Proudly Presents
ZOMBIE TOWN – A DOCUMENTARY PLAY
By Tim Bauer
Directed by Lauren Caldwell
REVIEW by Tom Miller
In a review of a zombie play, there should either be absolutely no brain jokes, or otherwise, dozens of them. This reviewer unreservedly chooses the low road. This is not Beckett or Pinter. We want to see some zombies eat some Goddamn brains! And we want to see it in Haywood, Texas! Yes, many jokes are made at the expense of Texas stereotypes, but as Caldwell hails from Texas, you can be sure the disparagement will be treated with affection, humor, and will also be spot-on! And leave your brains at home, for all the right reasons. A veteran theatre goer of note offered the following summation: “It’s wonderful trash.” And indeed, Zombie Town is Grindhouse, John Waters, kitschy, campy, and in select moments, truly frightening. It is an inverse Midsummer Night’s Dream—the play within a play, set in a town’s community theatre with blood, brains, screams, and Slash (yes, a doppelgänger of Slash from the rock-n-roll band, Guns and Roses). I dare say this play, and to an extent Lauren Caldwell herself, are indicative of steampunk-meets-Rabelaisian—Rabelaisian means ‘bawdy’ if your brain recently got eaten. Yes there is language, yes there is sex. Don’t bring your 6 year old. But maybe bring your teen(s); these are the kids made this stuff up anyway. Caldwell takes reasonably good and funny material and jacks up the ‘cerebral matter’ with spectacle, music, hyperbolic staging, and a pack of zombies so fierce and freaky, they make the zombies of Thriller look like they belong in Mr. Rogers neighborhood.
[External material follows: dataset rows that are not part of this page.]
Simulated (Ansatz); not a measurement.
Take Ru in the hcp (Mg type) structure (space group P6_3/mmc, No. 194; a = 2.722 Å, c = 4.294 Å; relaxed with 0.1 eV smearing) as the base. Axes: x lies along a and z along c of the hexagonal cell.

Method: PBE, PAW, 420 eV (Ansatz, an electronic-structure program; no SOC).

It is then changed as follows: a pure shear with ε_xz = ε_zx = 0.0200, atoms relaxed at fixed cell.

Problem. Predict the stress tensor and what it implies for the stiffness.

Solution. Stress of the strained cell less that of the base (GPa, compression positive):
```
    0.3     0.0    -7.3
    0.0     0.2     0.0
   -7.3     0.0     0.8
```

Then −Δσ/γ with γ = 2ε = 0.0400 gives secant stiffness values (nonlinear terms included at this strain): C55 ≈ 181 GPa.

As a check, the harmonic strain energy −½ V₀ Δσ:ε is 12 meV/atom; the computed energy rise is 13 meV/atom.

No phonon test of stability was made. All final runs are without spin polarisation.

Let’s talk about the cast. Each member of the ‘human’ cast takes on five roles with the exception of Logan Wolfe who takes on four [Slash is a big enough character to count for two] for a total of twenty-four completely realized characters. With lightning speed, they effortlessly switch between these characters, one after another, with subtle changes in headwear, sunglasses, couture, and the like (Properties by Jacob Foster, Stage Management by Amber Wilkerson). Different accents, tones, inflections, physical portrayals—they make it look so effortless, but this is real-deal theatre! This style is a natural for the always outstanding Matthew Lindsay, having prepared several Christmases with the seasonal multi-character two-person play, A Tuna Christmas. Likewise, multi-characterization is Christopher Swan’s specialty. We remember the genius of Mr. Swan on the Hippodrome stage in the one-person play, This Wonderful Life—a retelling of the film, It’s a Wonderful Life in which he portrayed every freakin’ character in the movie! The rest of the cast holds their own in presenting the same demands. Especially good is Michelle Bellaver and Josh Price, who seem to share a talent for embodying characters that are at once absurd and goofy, and yet possessive of sympathy, empathy, and endearment. We care about these souls. Yes, we want their brains eaten, but we care!
On to the zombies—the meat in the “brain-tatoes.” (Groans and moans!) Out-dancing Michael Jackson’s undead posse, these supremely iconic creatures hiss, scream, bleed, eat stuff off the trees, crawl, creep, and pop right out of the darkness just when you think they’re dead again. We learn you have to kill the brain to kill the creatures. And brains are killed with shovels, guns, two-by-fours, whatever is laying around when the shit hits the fan. The costumes by Marilyn A. Wall (with Zachary Ryan) are macabre, ghostly, dirty, and define each of these ghouls with their own unique personalities. Though they have only one line to remember, “Braaaaains!” they manage to be almost as fully fleshed out at their talking human counterparts through extreme physical performances. These zombies will lurk out of the shadows of a realistic fog-filled graveyard (Kent Barrett, scenic design, Michael A. Eaddy, technical director, and Robert P. Robins, lighting) and suddenly BANG! (Sound Design by Amanda Yanes) A rock song kicks in and you’ve got a zombie dance party from Hell (Choreography by Rick Rose). Annelih G.H. Hamilton, Joshua Hamilton, Nichole Hamilton (enough Hamiltons to eat all the brains in the theatre), Kenneth Smoak, and Marissa Toogood become a precision ensemble and grunt into some impressive step-dancing that was particularly remarked about in the positive both by preliminary word-of-mouth and post-show banter. These zombies can dance! Their make-up is beyond realistic (Makeup by Zackery Ryan), but with stylizations reminiscent of the best of Tim Burton mixed with old-school Herk Harvey flavor (the original zombie master, he of the cinematic Carnival of Souls [1962, not the dead-on-arrival remake.]) Altogether, the effect is so good, you can smell the decay as you snort your way from one laugh to the next. Yes, this play is funny.
To belabor the plot would do a disservice to the many surprise pleasures of this play. Suffice to say that in the shocking conclusion, the genius of Caldwell’s Halloween selection and how it relates to the magic of theatre is spectacularly revealed. Sometimes, we need to take a break from the grind of our lives, the terrors of our world, the pressures of our economy, and the frustration of Government lockdown. It’s Halloween! What better place to be than in a theatre full of brain-eating zombies and a nice group of young talented actors and crew members who will be terrorized, mauled, and eaten instead of you!
Outside the safety of the theatre, you and your gray matter will have to take your chances.